Q. Will they be enough to address the dominance of BT players in this space?
Big Tech in AI has become big because of an audacious land grab. They have taken advantage of a regulatory vacuum to train their models on publicly available data sets. Without such exploitation, the valuation of these companies will be a fraction of what they are today. India must move to a future where consented data flows are used to train models, and there is traceability and accountability of the data used to train models. This will create better foundations of legal certainty and ensure that value can flow back to the data creators. We will need technologies like Verified Credentials to ensure trusted data flows, and to curb the menace of fake news.
We also need to clamp down on patenting of AI methods in India, which will spawn a lot of legal challenges. Section 3(k) of the Indian Patents Act says that, “mathematics, business methods, computer programs per se and algorithms,” are not eligible for patents. Ai patents are essentially patents on algorithms and should not be allowed. Patenting requires a lot of business sophistication and capital. Therefore, patents can become a tool for Big Tech to prevent startups from flourishing. We also need to urgently ramp up research in AI governance to ensure that society as a whole benefits from AI.
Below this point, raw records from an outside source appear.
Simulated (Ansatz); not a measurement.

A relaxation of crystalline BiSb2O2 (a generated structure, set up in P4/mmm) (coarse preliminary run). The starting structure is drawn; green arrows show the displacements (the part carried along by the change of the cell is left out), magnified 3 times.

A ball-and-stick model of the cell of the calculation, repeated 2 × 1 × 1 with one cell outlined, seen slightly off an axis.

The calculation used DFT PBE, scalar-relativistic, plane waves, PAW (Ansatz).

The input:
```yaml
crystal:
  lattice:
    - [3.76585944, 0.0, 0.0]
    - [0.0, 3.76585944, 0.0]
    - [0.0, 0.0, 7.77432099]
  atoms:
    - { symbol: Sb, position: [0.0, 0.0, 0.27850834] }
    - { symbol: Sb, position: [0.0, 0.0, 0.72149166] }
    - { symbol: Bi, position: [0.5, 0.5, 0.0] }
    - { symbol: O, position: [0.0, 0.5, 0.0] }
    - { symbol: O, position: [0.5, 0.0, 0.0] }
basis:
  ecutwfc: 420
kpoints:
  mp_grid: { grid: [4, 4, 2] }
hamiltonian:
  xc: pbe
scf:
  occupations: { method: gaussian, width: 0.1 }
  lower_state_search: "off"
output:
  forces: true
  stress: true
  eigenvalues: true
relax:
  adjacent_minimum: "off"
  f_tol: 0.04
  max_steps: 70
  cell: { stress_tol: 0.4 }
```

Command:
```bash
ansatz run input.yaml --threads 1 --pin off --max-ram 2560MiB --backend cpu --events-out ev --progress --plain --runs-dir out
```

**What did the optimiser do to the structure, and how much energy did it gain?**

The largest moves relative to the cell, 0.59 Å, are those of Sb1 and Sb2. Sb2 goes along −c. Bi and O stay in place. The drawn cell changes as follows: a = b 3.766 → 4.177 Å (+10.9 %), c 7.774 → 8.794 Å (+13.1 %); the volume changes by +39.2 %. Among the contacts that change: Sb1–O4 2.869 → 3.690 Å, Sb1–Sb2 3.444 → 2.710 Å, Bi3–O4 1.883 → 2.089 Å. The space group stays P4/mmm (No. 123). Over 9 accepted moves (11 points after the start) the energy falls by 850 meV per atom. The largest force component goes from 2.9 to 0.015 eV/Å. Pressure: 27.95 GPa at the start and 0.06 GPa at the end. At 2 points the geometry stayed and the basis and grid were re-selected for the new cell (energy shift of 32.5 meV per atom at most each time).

Q. Is there a risk of replacing global Big Tech with domestic Big Tech — or perhaps that’s the objective?
India is one of the most unequal countries in the world with 22% of the national income held by the top 1%, while the bottom 50% holds just 13% in 2021, according to the World Inequality Report 2022. If there is an implicit strategy to support National Big Tech companies, it will only exacerbate income inequality in India. We must use open source, open data, capacity building, and judicious AI governance to ensure that the benefits of AI are widely dispersed.